Make this bakery-style Blueberry Cream Cheese Bread for a moist, tender loaf perfect for breakfast or brunch. It features fresh blueberries and a rich, tangy cream cheese swirl.
Author:oliviarosewood
Prep Time:20 min
Cook Time:60 min
Total Time:80 min
Yield:1 loaf (8-10 servings) 1x
Category:Breakfast
Method:Baking
Cuisine:American
Diet:Vegetarian
Ingredients
Scale
1 3/4 cups all-purpose flour
1 teaspoon baking powder
1/2 teaspoon baking soda
1/2 teaspoon salt
1 cup granulated sugar
1/2 cup (1 stick) unsalted butter, softened
2 large eggs
1 teaspoon vanilla extract
1/2 cup sour cream or plain Greek yogurt
1 cup fresh or frozen blueberries (do not thaw if frozen)
4 ounces cream cheese, softened
1/4 cup granulated sugar (for cream cheese filling)
Preheat your oven to 350°F (175°C). Grease and flour a standard 9×5 inch loaf pan.
In a medium bowl, whisk together the flour, baking powder, baking soda, and salt. Set this dry mixture aside.

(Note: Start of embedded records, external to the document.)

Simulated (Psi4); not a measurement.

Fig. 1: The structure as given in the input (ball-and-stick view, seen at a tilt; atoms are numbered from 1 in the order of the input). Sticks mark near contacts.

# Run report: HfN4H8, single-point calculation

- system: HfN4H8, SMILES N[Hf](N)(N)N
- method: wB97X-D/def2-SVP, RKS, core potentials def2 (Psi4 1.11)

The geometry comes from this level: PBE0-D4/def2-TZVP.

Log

In a large bowl, beat the softened butter and 1 cup of sugar with an electric mixer until light and fluffy, about 2 minutes.
Beat in the eggs one at a time, mixing well after each addition. Stir in the vanilla extract.
Add the sour cream or yogurt, mixing until just combined. Do not overmix.
Gently fold the dry ingredients into the wet ingredients until just combined.
In a separate small bowl, gently toss the blueberries with 1 tablespoon of flour to prevent sinking. Fold the floured blueberries into the batter.
Prepare the cream cheese filling: Beat the softened cream cheese, 1/4 cup sugar, egg yolk, and 1/2 teaspoon vanilla extract until smooth.
Pour half of the blueberry batter into the prepared loaf pan. Drop spoonfuls of the cream cheese mixture evenly over the batter. Top with the remaining blueberry batter.
Use a knife or skewer to gently swirl the cream cheese layer through the batter a few times to create a marbled effect.
Bake for 50 to 60 minutes, or until a wooden skewer inserted into the center comes out clean. If the top browns too quickly, loosely tent it with foil after 35 minutes.
Let the bread cool in the pan for 10 minutes before carefully turning it out onto a wire rack to cool completely.
If using the glaze, whisk together the powdered sugar and milk until smooth. Drizzle over the cooled bread before slicing and serving.
Notes
If you use frozen blueberries, do not rinse or thaw them before tossing them in flour and folding them into the batter.
For the best cream cheese swirl, ensure your cream cheese is fully softened to room temperature.
This bread freezes well once completely cooled. Wrap tightly in plastic wrap and then foil.